Interview

Sunday Robotics raises $165M Series B at $1.15B valuation, shifts focus from demos to real home deployments

Mar 16, 2026 with Tony Zhao

Key Points

  • Sunday Robotics raises $165M Series B at $1.15B valuation to fund real home deployments this year, abandoning the demo-heavy approach that has defined robotics startups.
  • The company collects training data through gloves that mirror robot hand movements, letting thousands of people gather high-precision tactile data across diverse home environments.
  • CEO Tony Zhao argues synthetic data lifts everyone but real-world fidelity still closes the final gap from 95% to 99.99% accuracy in manipulation tasks.
Sunday Robotics raises $165M Series B at $1.15B valuation, shifts focus from demos to real home deployments

Summary

Sunday Robotics raised $165 million in Series B funding at a $1.15 billion valuation, led by Kotu. CEO Tony Zhao announced the company is moving away from demos and shifting its entire focus to real-world home deployments this year.

Zhao frames the home as the long-term proving ground for physical intelligence because of its inherent complexity. The initial beta program will target high-friction household chores: laundry, dishes, organization, and cleaning. These are the tasks people spend the most time on and hate the most.

Data collection

Sunday's proprietary advantage sits in how it collects training data. Rather than deploying thousands of robots, the company manufactures gloves that mirror the robot's hand movements. Users wear the gloves in their own homes and collect data during everyday activities. This approach yields high-quality hand data with precise movements, force feedback, and tactile information. It also yields high diversity across thousands of people performing tasks in varied environments, and high volume since people can wear gloves part-time on flexible schedules.

Zhao plans to scale to thousands of data collectors this year to build a proprietary dataset for training the foundational physical intelligence model. Egocentric video data from sources like GoPro footage lacks precision and loses force information. Sunday's strategy is to blend public internet video with proprietary glove data. Public data extracts broad knowledge about physics and how spaces are arranged. Proprietary data bridges the gap from general knowledge to a deployable, valuable product.
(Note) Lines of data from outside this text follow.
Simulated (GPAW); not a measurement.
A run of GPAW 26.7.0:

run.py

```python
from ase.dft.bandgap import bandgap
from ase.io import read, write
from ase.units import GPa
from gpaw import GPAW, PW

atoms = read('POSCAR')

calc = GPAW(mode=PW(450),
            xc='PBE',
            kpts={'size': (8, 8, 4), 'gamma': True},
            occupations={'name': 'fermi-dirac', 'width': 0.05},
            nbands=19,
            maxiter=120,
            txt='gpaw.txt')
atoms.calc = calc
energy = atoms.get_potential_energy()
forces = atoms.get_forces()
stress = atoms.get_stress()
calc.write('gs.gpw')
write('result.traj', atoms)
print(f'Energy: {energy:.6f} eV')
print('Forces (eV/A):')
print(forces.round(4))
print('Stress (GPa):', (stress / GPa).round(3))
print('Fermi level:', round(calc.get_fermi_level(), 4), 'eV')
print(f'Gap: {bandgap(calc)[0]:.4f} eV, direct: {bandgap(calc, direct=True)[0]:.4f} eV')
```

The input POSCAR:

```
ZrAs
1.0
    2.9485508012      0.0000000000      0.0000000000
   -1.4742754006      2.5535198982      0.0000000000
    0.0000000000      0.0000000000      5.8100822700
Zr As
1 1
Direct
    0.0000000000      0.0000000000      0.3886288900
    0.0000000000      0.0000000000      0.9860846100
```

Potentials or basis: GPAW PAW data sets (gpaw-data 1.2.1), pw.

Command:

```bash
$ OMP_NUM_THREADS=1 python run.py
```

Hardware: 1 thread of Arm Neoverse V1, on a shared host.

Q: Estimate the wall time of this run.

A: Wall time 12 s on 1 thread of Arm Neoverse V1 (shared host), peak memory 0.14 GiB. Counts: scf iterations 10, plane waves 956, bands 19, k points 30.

Synthetic data and world models

Zhao sees synthetic data generation from world models as valuable for improving all models. But he is skeptical it will close the final gap. Jumping from 95% to 99.99% accuracy, or solving the last millimeter of a manipulation task, still requires real data fidelity. Synthetic data helps with breadth. Real data is needed for precision.

Home is the long-term goal because it is messy enough to drive genuine physical intelligence. As the robot's capabilities grow, offices, hotels, and other structured environments will unlock as secondary opportunities. Zhao is keeping that door open but has not prioritized it.

The bet is concrete: deployments in real homes this year, not more polished demos.